Council Agrees: Stop Latham Park Erosion First
Barrington Town Council approves recommendation by Parks and Recreation Commission to craft an erosion-control plan before building a new playground at Latham Park.
Halting the erosion of the shoreline at Latham Park in the Bay Spring neighborhood has always been part of the master plan for the site.
But it got some renewed attention at last Monday’s Town Council meeting because of a push by two neighborhood groups who want to renovate the playground at the park – even if they can’t agree on a play area for the bay-front facility.
The groups did manage to get the Parks and Recreation Commission to agree that erosion control must be addressed first – the sooner the better. That’s the recommendation Melissa Horne, chairwoman of the parks commission, asked the councilors to endorse.
“We voted for the Town Council to direct the town manager to address the erosion problem before any playground is approved,” Horne said.
The councilors did just that by a unanimous 5-0 vote after hearing Horne say that “erosion there is pretty well documented. Before more investment is made, we need to make sure the improvements are protected.”
Indeed, Phase One of the master plan for Latham Park recognizes that the shoreline needs to be stabilized first. It’s item A in the plan.

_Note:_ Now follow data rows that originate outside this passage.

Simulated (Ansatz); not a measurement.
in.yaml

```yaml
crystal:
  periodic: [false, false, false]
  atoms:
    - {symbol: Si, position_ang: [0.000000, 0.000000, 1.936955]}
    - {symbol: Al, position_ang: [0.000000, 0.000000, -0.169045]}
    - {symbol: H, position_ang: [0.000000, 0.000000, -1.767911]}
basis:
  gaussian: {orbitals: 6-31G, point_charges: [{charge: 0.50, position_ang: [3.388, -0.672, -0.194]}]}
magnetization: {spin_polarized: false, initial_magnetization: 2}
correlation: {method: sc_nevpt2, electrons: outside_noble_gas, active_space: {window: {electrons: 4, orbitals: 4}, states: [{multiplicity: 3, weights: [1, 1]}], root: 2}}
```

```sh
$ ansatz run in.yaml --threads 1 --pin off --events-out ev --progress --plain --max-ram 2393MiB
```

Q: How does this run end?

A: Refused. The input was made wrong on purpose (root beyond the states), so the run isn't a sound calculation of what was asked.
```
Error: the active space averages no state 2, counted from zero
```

Introducing a "creative play area" does not come until Phase Three of the master plan. That’s the part of the plan that has the two groups at an impasse.
The Town Council did hear statements from representatives of the two playground groups, who are divided over putting in a traditional set of swings and sliding board or a “natural” play area made of earth berms, logs, trees, rocks and water.
“We must remember that this is a children’s playground,” said Councilor Kate Weymouth before casting her vote for the erosion study. “And we must recognize that people can be uncomfortable with creative thinking and new ideas.”
With the councilors’ approval, Town Manager Peter DeAngelis Jr. said he will now commission a study to see what needs to be done “once and for all to halt the erosion.”
DeAngelis said he plans to draft an RFQ (request for qualifications) to solicit the expertise needed to study the site and develop cost estimates for a “shovel-ready project.”
“It’s time we had a good, sound concrete plan,” he said.
Town Councilor Bill DeWitt asked DeAngelis if he could give an estimate for the cost of the study.
“I hesitate to give a number with bids to be sought,” he said.
DeWitt then reminded everyone that Barrington is facing a significant increase in its pension costs, which will severely limit the money available to do studies like this one.
It is the lack of funds for Latham Park – funds from a recreation bond that were shifted to Barrington Beach instead, that put the master plan on the shelf even as a new playground was being sought.